The Harvey Haddix Rule And Extra Innings

Friday, February 10, 2017

THE HARVEY HADDIX RULE: An Exception to Extra Innings Change

Even if I knew the world would end tomorrow, I would still say, “Play ball.”

While the Anthropocene is already in extra innings, and might well wrap itself up with one walk-off-into-oblivion Grand Slam, how long a baseball game might last is less speculative. Changes are afoot: A proposal to alter how extra innings (or what would be called “overtime” in other sports) is played in professional baseball has reached the first stage of implementation. Starting in the lowest levels of the minor leagues, any game that is still tied after the ninth inning will have the 10th inning start with a runner already in scoring position.

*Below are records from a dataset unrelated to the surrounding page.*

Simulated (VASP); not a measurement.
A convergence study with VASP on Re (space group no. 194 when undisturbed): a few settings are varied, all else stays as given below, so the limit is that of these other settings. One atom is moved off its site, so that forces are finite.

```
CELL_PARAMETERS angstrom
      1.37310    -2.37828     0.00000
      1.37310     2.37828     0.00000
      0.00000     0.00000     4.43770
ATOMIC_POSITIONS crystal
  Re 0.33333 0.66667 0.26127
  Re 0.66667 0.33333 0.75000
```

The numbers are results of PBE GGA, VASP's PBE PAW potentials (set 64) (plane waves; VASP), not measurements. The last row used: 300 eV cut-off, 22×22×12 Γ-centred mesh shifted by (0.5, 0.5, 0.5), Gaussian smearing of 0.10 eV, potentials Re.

I can understand the impetus behind this rule change. Professional baseball is a continental traveling circus at this point, and athletes are highly paid performers. With ticket prices at exorbitant levels, one deserves to see them at their best, and to ask someone to play 16 innings and then head to the airport and fly cross-country in order to play a game the very next night tests the limits of reaction times. The rule would accommodate the social evolution of the game’s maturation as part of a globalized economy.

I tend not to favor rule changes in baseball. I savor the continuity of the game. But let us remember that the game itself went through radical changes before it finally settled on its current rules, and even less than a century ago the spitter was still a legal pitch. Like it or not, the DH is now firmly embedded in the game, and some people believe that the National League should give in and adopt that change, too. One recent change has long overdue: the banning of slides into second base outside of the base path.

I would be in favor of the change regarding extra innings, with the following variations:

1) the tenth inning starts with a runner on first. In point of fact, as every manager knows who watches his pitcher walk the first batter in an inning, the odds that that runner will score are uncomfortably high. What this rule will do is increase the value of the utility player who has worked hard at the craft of stealing bases. It will also create immediate tension in the game. Will the runner take off for second base? From the first pitch of the top of the tenth, the game’s momentum will swirl in expectation.
2) in regards to the DH rule, the National League should allow a DH for the pitcher in extra innings only. This will also increase the likelihood of a swift resolution to the game.
3) if the runner on first does not score after starting on first base in the 10th inning, then and only then does the runner start on second base. In the 11th inning, the pressure will truly build.
4) if the runner on second does not score in either the top or the bottom of the 11th, then the 12th inning starts with the runner on third.

There is one concern I have about this rule change. How would it affect the record book in regards to no-hitters and perfect games. As we all know from the sad fate of Harvey Haddix, it’s possible to throw 12 perfect innings of baseball and still lose a game. But let’s imagine a pitcher who has thrown a perfect game for nine innings and still must confront a duet of zeros on the scoreboard. The other pitcher has thrown an eight-hit shutout, and the game must go on to extra innings.

Allowing a runner to start the inning on the basepaths seems an affront to anyone who accomplishes the feat of nine perfect innings. Let’s call it the Harvey Haddix rule: if a pitcher has pitched nine perfect innings, the other team is not allowed a runner on base to start extra innings. This would not apply, by the way, to no-hitters; only perfect games. So my fifth point in the above list is non-negotiable as far as I’m concerned. The Harvey Haddix rule must be a part of this change to the baseball rulebook.

Finally, this rule change would indeed be a concession to those who stand up for tradition in baseball, but let’s talk about the real impact of concessions. The truth is that concession sales no doubt drop significantly in extra innings, and I have no doubt that the owners will be convinced to adopt this rule because it improves the bottom line of concession sales. By the 14th inning, the dwindling sales of soft drinks and souvenirs surely must make the owners go, “Let’s get this over with and start counting final receipts.”